California-style mass-shoplifting comes to Minnesota

It seems that Minnesota only imports the worst ideas from California.

On Black Friday, a group of 20-30 people stole merchandise from a Best Buy store in south suburban Burnsville, Minnesota. The brazen, organized theft at 8 p.m. in the evening echoed recent incidents in California.

At about the same time on Friday night, a smaller group of about a dozen hit a different Best Buy in the east metro suburb of Maplewood. The near-simultaneous raids were significant enough to make national and even international news.

The mass-shoplifting problem has gotten so bad in the Golden State, that the normally soft-on-crime San Francisco District Attorney Chesa Boudin is handing out felony indictments.

San Francisco has suffered a rash of organized retail theft in recent years, the result of 2014’s Proposition 47. This ballot initiative essentially decriminalized theft of property worth less than $950.

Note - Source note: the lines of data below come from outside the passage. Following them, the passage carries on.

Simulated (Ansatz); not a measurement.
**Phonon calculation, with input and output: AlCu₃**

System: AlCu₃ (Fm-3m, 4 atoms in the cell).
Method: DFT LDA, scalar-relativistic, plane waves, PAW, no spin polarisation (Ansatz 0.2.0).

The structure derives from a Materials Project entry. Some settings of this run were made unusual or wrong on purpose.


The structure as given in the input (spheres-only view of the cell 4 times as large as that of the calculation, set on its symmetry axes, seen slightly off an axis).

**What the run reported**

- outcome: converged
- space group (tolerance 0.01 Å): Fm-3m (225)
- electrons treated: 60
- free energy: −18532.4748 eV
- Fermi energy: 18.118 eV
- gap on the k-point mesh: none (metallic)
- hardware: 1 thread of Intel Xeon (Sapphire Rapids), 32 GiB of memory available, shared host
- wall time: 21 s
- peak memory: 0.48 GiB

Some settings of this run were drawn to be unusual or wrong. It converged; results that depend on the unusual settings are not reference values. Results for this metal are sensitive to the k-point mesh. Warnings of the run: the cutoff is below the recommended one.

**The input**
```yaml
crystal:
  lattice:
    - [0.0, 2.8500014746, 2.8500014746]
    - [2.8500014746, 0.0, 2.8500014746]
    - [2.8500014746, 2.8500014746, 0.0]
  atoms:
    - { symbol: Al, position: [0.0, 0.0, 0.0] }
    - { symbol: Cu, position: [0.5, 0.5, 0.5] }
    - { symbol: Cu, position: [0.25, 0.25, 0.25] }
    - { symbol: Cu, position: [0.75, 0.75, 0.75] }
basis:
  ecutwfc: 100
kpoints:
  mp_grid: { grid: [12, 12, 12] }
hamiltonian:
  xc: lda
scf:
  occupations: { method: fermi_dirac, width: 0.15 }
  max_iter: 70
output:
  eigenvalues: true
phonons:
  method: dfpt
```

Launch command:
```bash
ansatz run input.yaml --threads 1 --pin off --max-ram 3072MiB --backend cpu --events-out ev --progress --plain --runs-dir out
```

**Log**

Now, California thieves have been emboldened to take on higher-priced merchandise. It began a week ago, when more than a dozen ransacked a Louis Vuitton store in San Francisco’s tony Union Square shopping district. Similar incidents have occurred elsewhere in Northern California, as well as Los Angeles and Chicago.

Best Buy has its corporate headquarters in nearby Richfield, Minnesota. The company issued a statement calling for federal legislation to combat the reselling of stolen goods.

It will be interesting to see what approach Minnesota officials will take to these sorts of crimes, as the disorder on the coast spreads across America.